# Homework Help: Deceleration of a car.

1. Dec 8, 2011

### Kujanator

1. The problem statement, all variables and given/known data
The braking distance is the distance the car travels while decelerating once the brakes have been applied. A car of mass 450kg is travelling at a speed of 70MPH (31.3ms-1) when the driver makes an emergency stop.
Calculate the deceleration of the car (Assume a uniform deceleration)

We're also told that at 70mph/31.3ms-1 that the breaking distance is 75 m.

3. The attempt at a solution
I did initially try to do this using the equations of motion but that gave me a huge answer, and didn't take into account the mass of the car so I didn't think it was right.

Any help is hugely appreciated!

2. Dec 8, 2011

### Staff: Mentor

You should show your attempt, even if it has an error or two. That way we will know how to help.

3. Dec 8, 2011

### Kujanator

Ok, this is what I did.

S=75
U=31.3
V=0
A=?
T=?

s=u²+2as
0=31.3²+2*a*75
0=979.69+150a
-979.69/150=a
a=-6.53 ms-2

Which looking back doesn't look too bad, when I did it first time I think I accidentally must have typed the wrong numbers into my calculator because I got -1000ms-2. I'm just thinking I did it wrong because I didn't use the mass.

4. Dec 8, 2011

### Staff: Mentor

Looks good.

One small nit though, in your first equation you put "s" on the left where you meant to put "V2". Clearly a typo, since you correctly substituted the value of V2 in your next line. So overall, well done.

5. Dec 8, 2011

### Kujanator

There's just one other part:
The car is then filled with passengers so that its mass is doubled. Calculate its stopping distance when travelling at 70MPH. Assume the force calculated in b(ii) remains constant.

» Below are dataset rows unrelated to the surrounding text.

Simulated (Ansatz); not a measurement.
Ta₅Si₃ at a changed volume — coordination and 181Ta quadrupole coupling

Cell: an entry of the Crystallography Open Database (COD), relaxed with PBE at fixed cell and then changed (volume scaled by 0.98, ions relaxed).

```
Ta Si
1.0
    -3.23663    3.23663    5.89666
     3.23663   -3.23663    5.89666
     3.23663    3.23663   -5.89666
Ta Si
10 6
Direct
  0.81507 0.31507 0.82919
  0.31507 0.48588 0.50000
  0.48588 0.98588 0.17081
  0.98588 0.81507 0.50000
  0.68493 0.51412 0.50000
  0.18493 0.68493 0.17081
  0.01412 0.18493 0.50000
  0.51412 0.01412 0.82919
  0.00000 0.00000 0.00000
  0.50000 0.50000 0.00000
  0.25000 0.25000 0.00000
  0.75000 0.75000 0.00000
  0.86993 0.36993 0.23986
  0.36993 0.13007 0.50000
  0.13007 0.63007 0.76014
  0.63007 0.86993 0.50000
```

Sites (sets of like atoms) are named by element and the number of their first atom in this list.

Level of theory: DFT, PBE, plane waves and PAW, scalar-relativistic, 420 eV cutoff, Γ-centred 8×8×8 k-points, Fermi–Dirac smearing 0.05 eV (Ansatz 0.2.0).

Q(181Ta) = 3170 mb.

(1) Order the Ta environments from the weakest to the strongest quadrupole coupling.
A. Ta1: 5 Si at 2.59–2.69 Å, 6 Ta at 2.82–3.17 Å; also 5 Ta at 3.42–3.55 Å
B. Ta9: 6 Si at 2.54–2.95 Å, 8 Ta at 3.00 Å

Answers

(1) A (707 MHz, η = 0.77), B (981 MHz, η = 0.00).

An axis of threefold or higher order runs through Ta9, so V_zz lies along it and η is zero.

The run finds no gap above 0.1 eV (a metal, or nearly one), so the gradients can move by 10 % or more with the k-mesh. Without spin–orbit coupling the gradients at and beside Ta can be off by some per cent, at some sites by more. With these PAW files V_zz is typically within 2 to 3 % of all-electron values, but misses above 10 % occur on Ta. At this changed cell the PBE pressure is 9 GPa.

I calculated the force as:
F=ma
F=450*6.53= 2938.5N

How do I go about doing this is it:

2938.5 = 900 * a
2938.5/900 = 3.625

So:
v²=u²+2as
0=31.3²+2*3.625*s
-979.69/7.25=s
s=135 metres.

Thanks again!

6. Dec 8, 2011

### Staff: Mentor

Check your value for the new acceleration. Looks like a finger problem. Otherwise you're method works okay.

You could skip the force calculation if you realize that since F = MA, then A = F/M. Therefore if you double M you must halve A.